A fish was a fish. An egg was an egg. A chicken was a chicken. Vegetables came from gardens, roadside stands, local farms, or people close enough to answer a simple question: How was this grown?

That world is not completely gone, but most of us no longer live in it.

Today, food comes wrapped in reassurance. Fresh. Natural. Organic. Sustainable. Farm raised. Wild caught. Certified. Approved. Compliant. Recommended.

Some of those words matter. Some only matter if you know exactly what they mean. None of them should replace your own judgment.

This book began with a practical problem: I needed fast, flavorful food that did not make dinner feel like an emergency. As a single father making breakfast, lunch, and dinner for a teenager nearly every day, I learned something simple and humbling.

Children do not always complain when food is not good.

They just eat less.

That changes how you cook. It teaches you that dinner is not just fuel. It is timing, mood, comfort, trust, and whether the food feels worth eating when the day is already tired.

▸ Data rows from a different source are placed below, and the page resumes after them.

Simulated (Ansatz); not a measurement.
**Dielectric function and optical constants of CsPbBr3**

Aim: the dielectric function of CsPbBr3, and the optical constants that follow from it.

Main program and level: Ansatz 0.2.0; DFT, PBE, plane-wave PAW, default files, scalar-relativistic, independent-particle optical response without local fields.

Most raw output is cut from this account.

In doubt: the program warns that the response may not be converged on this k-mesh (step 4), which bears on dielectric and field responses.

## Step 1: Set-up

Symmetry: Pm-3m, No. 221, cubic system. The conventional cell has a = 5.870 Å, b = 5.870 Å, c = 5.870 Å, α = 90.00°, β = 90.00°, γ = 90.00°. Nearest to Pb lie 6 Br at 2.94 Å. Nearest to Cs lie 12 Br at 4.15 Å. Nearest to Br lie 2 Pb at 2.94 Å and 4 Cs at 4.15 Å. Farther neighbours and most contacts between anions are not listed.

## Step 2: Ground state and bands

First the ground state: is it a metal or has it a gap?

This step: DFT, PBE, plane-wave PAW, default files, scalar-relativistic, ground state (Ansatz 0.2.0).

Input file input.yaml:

That is why marinating matters.

Marinating is not just soaking food in sauce. It is a small act of preparation before pressure arrives. It is a little knowledge before anxiety takes over. It is a way to make tomorrow's meal before tomorrow arrives.

In my kitchen, fish, seafood, meat, poultry, eggs, butter, extra virgin olive oil, and trusted ingredients form the center of satisfying meals. Vegetables and fruits can have a place, but I use them selectively and with purpose. I prefer food from sources I trust whenever possible: local farms, farm stands, farmers markets, fishermen, butchers, small producers, or ingredients whose path to my kitchen makes sense.

This is not a book about fear. It is not a demand that everyone eat exactly as I do. It is a cooking book with a point of view: real food should be simple, flavorful, and easier to prepare than processed food.

A marinade gives dinner a head start. It can take salmon, shrimp, steak, chicken, pork, eggs, or a simple side dish and give it direction before the pan is hot. It can turn "What are we eating?" into "Dinner is already halfway done."

That is the real magic.

Not magic as fantasy.

Magic as transformation.

A little effort, done early, can go a long way.